Prey species have a whole bag of tricks to keep from becoming dinner. Fish school, birds flock, mammals herd. The idea is that a predator needs to pick out one individual to concentrate on in order to maximize success. Most predators make a kill only about one in ten tries at best. So, if you are bunched up and moving at top speed, the predator you are trying to avoid will lose you in the crowd. At least that's the theory. But predators have tricks up their proverbial sleeves as well. School of fish crowding into a tight ball so any individual is lost? Attack the whole ball like swordfish and marlin do. Lash about in a crowd and you are certain to hit something which can be eaten at leisure. Humpback whales go one better; they swim below the packed school of fish, and blow a stream of bubbles while circling the base. This "bubble net" serves to pack the school even more densely and the whale comes up from below, mouth open, to engulf the whole shebang.
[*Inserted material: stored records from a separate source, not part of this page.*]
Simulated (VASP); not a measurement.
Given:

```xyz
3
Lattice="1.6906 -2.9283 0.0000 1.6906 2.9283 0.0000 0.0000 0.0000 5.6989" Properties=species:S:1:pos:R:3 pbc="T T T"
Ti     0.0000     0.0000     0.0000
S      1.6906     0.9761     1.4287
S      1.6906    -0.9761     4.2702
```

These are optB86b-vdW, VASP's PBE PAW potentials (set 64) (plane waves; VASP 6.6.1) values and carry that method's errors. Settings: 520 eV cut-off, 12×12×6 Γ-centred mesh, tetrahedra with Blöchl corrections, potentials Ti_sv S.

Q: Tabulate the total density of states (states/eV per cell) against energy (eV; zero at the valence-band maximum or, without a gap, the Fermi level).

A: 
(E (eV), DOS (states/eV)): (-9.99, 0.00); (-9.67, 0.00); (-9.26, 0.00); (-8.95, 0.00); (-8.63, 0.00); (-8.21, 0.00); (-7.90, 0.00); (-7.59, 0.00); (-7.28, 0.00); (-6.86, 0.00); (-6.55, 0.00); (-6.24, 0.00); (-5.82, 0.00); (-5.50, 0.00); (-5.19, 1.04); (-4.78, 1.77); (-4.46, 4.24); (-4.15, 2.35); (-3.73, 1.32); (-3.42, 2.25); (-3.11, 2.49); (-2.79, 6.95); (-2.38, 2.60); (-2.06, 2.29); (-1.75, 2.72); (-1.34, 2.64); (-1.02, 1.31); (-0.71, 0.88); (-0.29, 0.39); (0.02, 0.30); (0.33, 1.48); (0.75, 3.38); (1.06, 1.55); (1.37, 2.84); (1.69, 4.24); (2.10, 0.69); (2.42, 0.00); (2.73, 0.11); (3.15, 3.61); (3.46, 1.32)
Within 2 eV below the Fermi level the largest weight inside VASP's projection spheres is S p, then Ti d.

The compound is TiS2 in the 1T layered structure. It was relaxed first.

I was beach combing at Bethany last fall when I saw a flock of sanderlings swirling up in a tight spiral. At first, I thought it was smoke until my eyes made out the individual birds. Sanderlings are those tiny sandpipers everyone sees at the beach but no one really notices. One of several related species of small sandpipers, known to birders as "peeps", they run up and down the beach, always staying just out of the wash of the surf. Running like clockwork toys, they examine each new swatch of wet sand for any tiny mole crab or other crustacean exposed by the receding wave. In fall, they form small flocks, some of which stay along the mid Atlantic, others travel to points south. The flock I was watching spiraled even tighter when a peregrine falcon appeared from out of nowhere. The sanderlings had seen it and recognized it for what it was and were taking the only defense they knew -keep moving, keep shifting. They seemingly moved in precise unison. Ornithologists originally thought flocking birds were telepathic by the way they seem to move as a single unit. Researchers, using high speed movies, were able to notice how one bird begins the move with the nearest neighbors mirroring it. The movement ripples across the flock too fast for the unaided human eye to see.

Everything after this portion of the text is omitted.